About 25 faculty members attended the meeting, during which the faculty also approved a report by Registrar Polly Griffin detailing the University’s fall semester opening enrollment and delivered a memorial resolution commemorating Robert Tucker, emeritus professor of politics, who died at the age of 92 in July.
The registrar’s report summarized the demographic makeup of the undergraduate and graduate student bodies. Griffin noted that the undergraduate population has grown by 633 students since Dean of the College Nancy Malkiel assumed her post in 1987.
The report also shows that nearly twice as many females as males concentrate in humanities and that every female engineering concentrator has two male counterparts. The gender balance was roughly equal for concentrators in the social sciences and math and natural sciences.
At the beginning of the meeting, emeritus politics professor Fred Greenstein presented the resolution commemorating Tucker’s achievements. Tucker worked for the Office of Strategic Services, the predecessor to the Central Intelligence Agency, and served as an interpreter at the U.S. Embassy in Moscow before joining the faculty. He was well known for his work on Soviet affairs and political psychology, and he wrote biographies of Karl Marx and Josef Stalin, Greenstein said.
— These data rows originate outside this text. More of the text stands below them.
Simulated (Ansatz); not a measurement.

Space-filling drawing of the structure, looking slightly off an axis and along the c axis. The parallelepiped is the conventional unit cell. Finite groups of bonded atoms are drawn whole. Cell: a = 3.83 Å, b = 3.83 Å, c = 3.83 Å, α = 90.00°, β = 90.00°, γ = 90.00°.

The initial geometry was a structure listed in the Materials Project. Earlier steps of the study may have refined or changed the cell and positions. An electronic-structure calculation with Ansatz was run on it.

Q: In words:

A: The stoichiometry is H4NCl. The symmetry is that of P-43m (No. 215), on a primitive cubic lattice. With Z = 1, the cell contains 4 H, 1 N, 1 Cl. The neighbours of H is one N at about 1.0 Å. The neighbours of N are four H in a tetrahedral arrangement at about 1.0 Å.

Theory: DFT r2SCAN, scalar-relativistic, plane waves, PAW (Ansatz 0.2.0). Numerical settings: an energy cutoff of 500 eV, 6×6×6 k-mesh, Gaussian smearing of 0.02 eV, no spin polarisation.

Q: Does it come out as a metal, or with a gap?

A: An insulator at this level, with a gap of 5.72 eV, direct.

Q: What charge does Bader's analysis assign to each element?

Following a moment of silence for Tucker, Malkiel asked the faculty to approve the removal of two courses — CBE 199: Great Inventions That Changed the World and CBE 410: Molecular Structure and Property: Product Engineering — from the curriculum owing to the retirement of James Wei, former dean of the Engineering School, who taught the courses.
“They, like their faculty members, have now left the University,” Malkiel said of the courses.
President Shirley Tilghman, who chaired the meeting, partly ascribed the low turnout to bad weather. “It is a good thing that I don’t see anything on the agenda that requires a quorum, because we would be in trouble if that were the case,” she said to the faculty.
The meeting lasted about 20 minutes. All motions were approved unanimously.